Self Forcing

Bridging the Train-Test Gap in Autoregressive Video Diffusion

Xun Huang¹ · Zhengqi Li¹ · Guande He² · Mingyuan Zhou² · Eli Shechtman¹
¹Adobe Research ²UT Austin

Paper | Website | Models (HuggingFace)

This repository extends the paper's implementation with new demo features (endless generation, synchronized cache purge strength, and a generator class refactor). For a practical overview and motivation, see my blog post: Self-Forcing: Making AI Video Generation Endless.

Self Forcing trains autoregressive video diffusion models by simulating the inference process during training, performing autoregressive rollout with KV caching. It resolves the train-test distribution mismatch and enables real-time, streaming video generation on a single RTX 4090 while matching the quality of state-of-the-art diffusion models.

demo.mp4

Requirements

We tested this repo on the following setup:

Nvidia GPU with at least 24 GB memory (RTX 4090, A100, and H100 are tested).
Linux operating system.
64 GB RAM.

Other hardware setup could also work but hasn't been tested.

Installation

Create a conda environment and install dependencies:

conda create -n self_forcing python=3.10 -y
conda activate self_forcing
pip install -r requirements.txt
pip install flash-attn --no-build-isolation
python setup.py develop

Quick Start

Download checkpoints

huggingface-cli download Wan-AI/Wan2.1-T2V-1.3B --local-dir-use-symlinks False --local-dir wan_models/Wan2.1-T2V-1.3B
huggingface-cli download gdhe17/Self-Forcing checkpoints/self_forcing_dmd.pt --local-dir .

GUI demo

python server.py

New Additions

I added several features and refactors to make the demo more powerful and interactive, inspired by real-time experimentation and explained in detail in the blog post: Self-Forcing: Making AI Video Generation Endless.

Endless Generation

What: Continuous, theoretically unbounded video generation. The model now rolls forward block-by-block using a noise buffer and a rolling KV cache, rather than stopping after a fixed number of frames (the blog post discusses the historical 81-frame limit and how to go beyond it).
How: The generator advances using a moving start index while maintaining an internal KV cache window. Decoding happens per block, and frames are streamed out as they are produced.
Where: Implemented in SelfForcingEndlessGenerator.endless_generation_task inside self_forcing.py.

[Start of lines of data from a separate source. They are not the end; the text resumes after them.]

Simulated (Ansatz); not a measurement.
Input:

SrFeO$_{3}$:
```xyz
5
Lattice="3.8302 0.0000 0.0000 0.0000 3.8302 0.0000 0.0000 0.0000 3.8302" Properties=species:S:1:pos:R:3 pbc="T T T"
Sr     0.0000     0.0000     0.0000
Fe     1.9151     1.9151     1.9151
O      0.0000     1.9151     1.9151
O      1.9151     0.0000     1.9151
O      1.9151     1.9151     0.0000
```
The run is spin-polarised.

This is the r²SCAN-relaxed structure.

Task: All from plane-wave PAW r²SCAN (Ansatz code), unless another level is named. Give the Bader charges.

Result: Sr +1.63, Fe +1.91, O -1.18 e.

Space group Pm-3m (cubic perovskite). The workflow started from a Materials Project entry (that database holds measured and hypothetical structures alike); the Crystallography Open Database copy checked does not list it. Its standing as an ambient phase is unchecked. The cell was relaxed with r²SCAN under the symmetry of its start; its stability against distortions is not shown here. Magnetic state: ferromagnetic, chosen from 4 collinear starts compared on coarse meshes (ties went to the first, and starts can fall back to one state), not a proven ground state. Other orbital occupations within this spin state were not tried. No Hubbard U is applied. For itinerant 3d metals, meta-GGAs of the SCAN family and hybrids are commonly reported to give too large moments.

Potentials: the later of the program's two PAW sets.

Cache Purge with Strength Control

Strength parameter: purge_strength is an integer in [0, 3] that controls when in the denoising cycle the purge is applied (earlier = stronger reset).
- strength 3 = earliest step (step 0) (strongest change, most reactive)
- strength 2 = early-mid (step 1)
- strength 1 = late-mid (step 2)
- strength 0 = latest step (step 3) (subtle change, most continuity)
Where: Use SelfForcingEndlessGenerator.purge_cache(purge_strength) or the Socket.IO event purge_cache with a purge_strength payload. Internally, see _denoise_frame in self_forcing.py.

Flicker Reduction via VAE Memory Handling

What: During continuous generation, the VAE’s decoding cache is maintained to preserve consistency across blocks, minimizing periodic flicker described in the blog.
Where: VAE decode/cache handling in _decode_block within self_forcing.py.

Real-Time Prompt Updates

What: Change the prompt mid-generation; the new condition takes effect on the next block. Combine with a purge for faster, cleaner transitions.
Where: SelfForcingEndlessGenerator.set_prompt(prompt); Socket.IO event new_prompt.

Demo Refactor: Generator Class API

What: The previous monolithic demo flow was refactored into a reusable class.
Where: self_forcing.py exposes SelfForcingEndlessGenerator, used by server.py.
Key methods:
- endless_generation_task(prompt, seed)
- set_prompt(prompt)
- purge_cache(purge_strength)
- stop_generating()
Streaming frames: Frames are emitted via a queue and Socket.IO (frame_ready) for immediate playback in the UI.

For a deeper dive into motivations, trade-offs, and usage patterns (e.g., guided transitions vs. hard prompt switches, synchronization effects, and degradation recovery), see the blog post: Self-Forcing: Making AI Video Generation Endless.

Training

Download text prompts and ODE initialized checkpoint

huggingface-cli download gdhe17/Self-Forcing checkpoints/ode_init.pt --local-dir .
huggingface-cli download gdhe17/Self-Forcing vidprom_filtered_extended.txt --local-dir prompts

Note: Our training algorithm (except for the GAN version) is data-free (no video data is needed). For now, we directly provide the ODE initialization checkpoint and will add more instructions on how to perform ODE initialization in the future (which is identical to the process described in the CausVid repo).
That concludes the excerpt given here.